IMAS conventions for the netCDF data format

This page describes the conventions for storing IMAS data in the netCDF4 data format. These conventions build on top of the conventions described in the NetCDF User Guide (NUG) and borrow as much as possible from the Climate and Forecast (CF) conventions.

Introduction

Goals

The netCDF library is a cross-platform library that enables to read and write self-describing datasets consisting of multi-dimensional arrays. The purpose of these IMAS conventions is to define how to store IMAS data, conforming to the IMAS Data Dictionary, in a netCDF file.

Principles for design

The following principles are followed in the design of these conventions:

  1. The data model described by the IMAS Data Dictionary is leading.

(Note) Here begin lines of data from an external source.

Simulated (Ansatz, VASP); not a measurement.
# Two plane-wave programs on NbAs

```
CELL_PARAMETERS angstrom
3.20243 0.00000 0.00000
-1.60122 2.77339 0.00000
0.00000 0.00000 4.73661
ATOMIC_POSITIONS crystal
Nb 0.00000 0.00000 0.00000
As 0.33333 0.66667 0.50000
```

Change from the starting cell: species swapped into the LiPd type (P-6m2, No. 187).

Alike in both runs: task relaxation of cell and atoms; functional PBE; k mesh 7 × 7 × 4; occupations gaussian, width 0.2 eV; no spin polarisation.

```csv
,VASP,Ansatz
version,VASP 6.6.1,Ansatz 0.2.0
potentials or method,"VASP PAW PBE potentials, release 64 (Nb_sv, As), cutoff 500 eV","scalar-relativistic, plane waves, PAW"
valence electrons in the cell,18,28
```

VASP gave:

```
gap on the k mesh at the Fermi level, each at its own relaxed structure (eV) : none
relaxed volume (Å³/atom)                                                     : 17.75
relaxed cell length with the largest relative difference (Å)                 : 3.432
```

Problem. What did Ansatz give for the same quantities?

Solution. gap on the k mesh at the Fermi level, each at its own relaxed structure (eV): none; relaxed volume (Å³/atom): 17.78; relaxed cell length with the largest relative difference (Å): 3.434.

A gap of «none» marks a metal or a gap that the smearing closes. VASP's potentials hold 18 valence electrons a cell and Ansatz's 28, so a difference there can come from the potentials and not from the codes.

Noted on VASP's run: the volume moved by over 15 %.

  2. The data should be self-describing without needing to access the Data Dictionary documentation. All relevant metadata should be available in the netCDF file.

  3. Widely used conventions, like the Climate and Forecast conventions, should be used as much as possible.

  4. It should be possible to store any valid IDS (according to the Data Dictionary) in an IMAS netCDF file.

Terminology

The terms in this document that refer to components of a netCDF file are defined in the NetCDF User’s Guide (NUG) and/or the CF Conventions. Some of those definitions are repeated below for convenience.

auxiliary coordinate variable

Any netCDF variable that contains coordinate data, but is not a coordinate variable (in the sense of that term defined by the NUG and used by this standard – see below). Unlike coordinate variables, there is no relationship between the name of an auxiliary coordinate variable and the name(s) of its dimension(s).

coordinate variable

We use this term precisely as it is defined in the NUG section on coordinate variables. It is a one-dimensional variable with the same name as its dimension [e.g., time(time)], and it is defined as a numeric data type with values in strict monotonic order (all values are different, and they are arranged in either consistently increasing or consistently decreasing order). Missing values are not allowed in coordinate variables.

multi-dimensional coordinate variable

An auxiliary coordinate variable that is multidimensional.

time dimension

A dimension of a netCDF variable that has an associated time coordinate variable.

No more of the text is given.